This month we highlight an early 1900s family photograph from the Callender, Goldsmith, and Cox family papers held at the Sam Houston Regional Library and Research Center in Liberty, TX. The subject of the photo, Russell Goldsmith, was a bookkeeper at Gulf Oil Refinery in Port Arthur, TX. Given its age and drawing-like appearance, this hand-colored image may be a gum bichromate print. The 11” x 8.5” photograph is mounted on curved board, which was popular in early 20th-century family portraiture. Boards were shaped into a dome with steam and custom framed beneath curved glass. At some previous time, this photograph was separated from its frame and its vulnerable dome shape was broken.
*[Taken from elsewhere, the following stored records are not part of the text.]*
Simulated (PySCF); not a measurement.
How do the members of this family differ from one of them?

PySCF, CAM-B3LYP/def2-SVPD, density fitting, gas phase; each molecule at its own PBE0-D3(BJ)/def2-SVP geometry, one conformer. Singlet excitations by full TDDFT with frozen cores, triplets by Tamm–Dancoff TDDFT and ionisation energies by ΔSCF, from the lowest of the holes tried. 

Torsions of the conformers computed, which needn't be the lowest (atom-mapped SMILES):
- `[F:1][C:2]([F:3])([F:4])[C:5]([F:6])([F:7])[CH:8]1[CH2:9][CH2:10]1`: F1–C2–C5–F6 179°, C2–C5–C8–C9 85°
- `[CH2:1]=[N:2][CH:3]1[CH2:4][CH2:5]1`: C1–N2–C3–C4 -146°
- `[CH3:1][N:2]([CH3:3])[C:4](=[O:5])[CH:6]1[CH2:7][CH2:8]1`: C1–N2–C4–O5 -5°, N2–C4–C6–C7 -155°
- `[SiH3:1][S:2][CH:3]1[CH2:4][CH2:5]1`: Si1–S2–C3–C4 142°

The goal for this treatment was to stabilize the item for storage and possible display within the skill set available to a book and paper conservator. Photograph conservation is a specialized field. It is hoped that the reversible elements of this treatment would allow work by a photo conservator at a later date if required.
After testing for media solubility, small amounts of thick wheat starch paste were worked into the exposed, broken board edges. Broken segments were aligned and Japanese tissue was adhered on the back of the item. This process required working in steps from the front and the back, while supporting the item’s curved shape. Even this iterative approach required compromises of alignment between the image area and the board’s convex shape. After many years of separation and changing environmental conditions, it is likely that the board pieces have drifted from their original shape.
The fragile nature of these repairs required careful housing for protection. The domed image was centered on mat board with pH-neutral bulk surgical cotton and a buffer sheet of Japanese tissue beneath. The item was then pressure-mounted to the backing board with window mats. A window mat cut slightly smaller than the image was bulked with three layers of archival corrugated board to accommodate the depth of the curve. Finally, a top window mat and cover mat were attached.
Abrasions in the image area along the broken edges were inpainted with acrylic paint and methyl cellulose, with an eye toward minimizing the visual impact of the damage. As the least reversible step in this treatment, inpainting presented an ethical dilemma. The choice was made due to the distracting nature of the cracks and the low probability of future re-treatment. The matted photograph will be stored in an artifact box. It is suitable for viewing and display as matted.